In 2016, during the commissioning phase of new extrusion line packages at a low-density polyethylene (LDPE) revamping project in Russia, a challenging problem developed—extruder motors winding temperature measurement (Figure 1).
Each extrusion package’s motor had six built-in winding temperature sensors installed inside; three of them were connected to a variable-speed drive (VSD) panel and distributed control system (DCS)/emergency shutdown (ESD) panels, and the other three were spare. The main aim of these sensors is to protect motors form overheating, and a relevant logic was implemented. When temperature reaches high-high (HH) level, a respective interlock in DCS/ESD is activated, triggering motor trip. Subsequently, the whole extrusion system also stops, and, later on, the whole plant has to be stopped (Figure 2).
The system included an ABB 1,350 kW, 3.3 kV, three-phase motor; a PT100 temperature sensor; and a WIKA passive, 4-20 mA temperature transmitter, which was later replaced by an Endress+Hauser transmitter.
At the very last stage of the commissioning phase, several tests of the extrusion line were done. All test runs have been successfully performed without any load—knives were not connected to die plate. However, during the next step, which is the test with a fully loaded drive, the motor was suddenly stopped by PSD trip within 20 minutes after start.
Everyone had strong suspicions there were some problems in the logic implementation; however, thanks to available trend and alarm logs, it was quickly discovered that the reason was a high level of winding temperature signals registered by controllers (160 °C). Further investigation revealed that the real temperature was quite normal and 160 °C is just a substitution value, which the controller generates in case of signal over-range. Therefore, the primary task was to understand what leads to this over-range.
Step 1: VSD panel modifications
First of all, an alarm log in the VSD panel was carefully checked. Unfortunately, there were a lot of alarms, and it was virtually impossible to figure out possible causes. After a short consultation with the manufacturer, some specific parameters in the VSD, such as switching frequency and time delays, were adjusted, but during the following test start the same problem occurred.

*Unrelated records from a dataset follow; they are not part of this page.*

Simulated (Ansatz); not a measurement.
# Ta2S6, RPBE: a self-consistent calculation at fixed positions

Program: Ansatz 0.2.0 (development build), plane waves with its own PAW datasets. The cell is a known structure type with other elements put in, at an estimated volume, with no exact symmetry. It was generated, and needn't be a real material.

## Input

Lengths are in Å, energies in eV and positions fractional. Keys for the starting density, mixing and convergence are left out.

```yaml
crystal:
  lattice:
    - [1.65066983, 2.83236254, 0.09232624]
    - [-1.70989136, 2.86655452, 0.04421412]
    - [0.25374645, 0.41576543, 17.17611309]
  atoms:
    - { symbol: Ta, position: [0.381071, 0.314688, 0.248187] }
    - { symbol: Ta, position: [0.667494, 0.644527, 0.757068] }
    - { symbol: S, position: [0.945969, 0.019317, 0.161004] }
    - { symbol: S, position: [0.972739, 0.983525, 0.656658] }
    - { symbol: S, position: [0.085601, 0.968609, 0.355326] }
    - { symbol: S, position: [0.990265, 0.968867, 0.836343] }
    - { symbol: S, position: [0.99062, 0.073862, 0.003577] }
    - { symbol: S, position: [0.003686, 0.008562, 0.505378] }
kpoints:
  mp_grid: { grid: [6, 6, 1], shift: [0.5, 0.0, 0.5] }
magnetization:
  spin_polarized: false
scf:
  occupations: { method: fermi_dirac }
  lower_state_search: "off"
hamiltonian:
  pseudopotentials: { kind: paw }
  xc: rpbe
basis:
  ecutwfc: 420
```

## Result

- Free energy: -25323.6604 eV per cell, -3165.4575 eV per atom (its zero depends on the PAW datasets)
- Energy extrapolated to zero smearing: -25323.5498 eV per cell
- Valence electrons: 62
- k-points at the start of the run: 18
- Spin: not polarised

Based on previous experience of having some problems with electronic control cards inside VSD panels, it was decided to examine the voltage level in the 24 Vdc power supply. This experiment showed that the voltage drops down to 14-15 Vdc within 10-15 minutes after the motor starts. Additionally, following DCS and ESD log analysis, demonstrated that this problem happens only when motor operates in a certain range of speed: 300–400 rpm.
Further detailed studies of the internal VSD log of events and electrical schemes showed that a possible reason could be a failure of the internal electronic board in the VSD, which provides temperature transmitters with the power supply. Moreover, stability of the similar bearing temperature signals of the same motor, which was energized directly from the DCS cabinet, also supported this idea.
Therefore, it was decided to provide the winding temperature transmitters with the power supply directly from the separate reliable power-supply unit installed in the VSD.
However, all of these modifications weren’t successful and, following test start, showed that the problem still remains.
Step 2: Elimination of installation omissions
At the same time, all details related to cable installations and connections were thoroughly scrutinized. As a result, several deviations from design solutions were discovered.
Cable between the junction box installed on the motor cover and the intermediate junction box was without individual screens, only with overall screen.
Cable shields were earthed in several points in the close distance near the motor, whereas in the VSD panel they were isolated. These deviations were eliminated—wrong cable was replaced, and all shields and spare cores were connected to each other inside junction boxes, isolated at field side and connected to instrument earth inside the VSD panel. Additionally, at this stage the very resistance of all PT100 sensors was checked, as well as shield isolation of control cables inside the motor.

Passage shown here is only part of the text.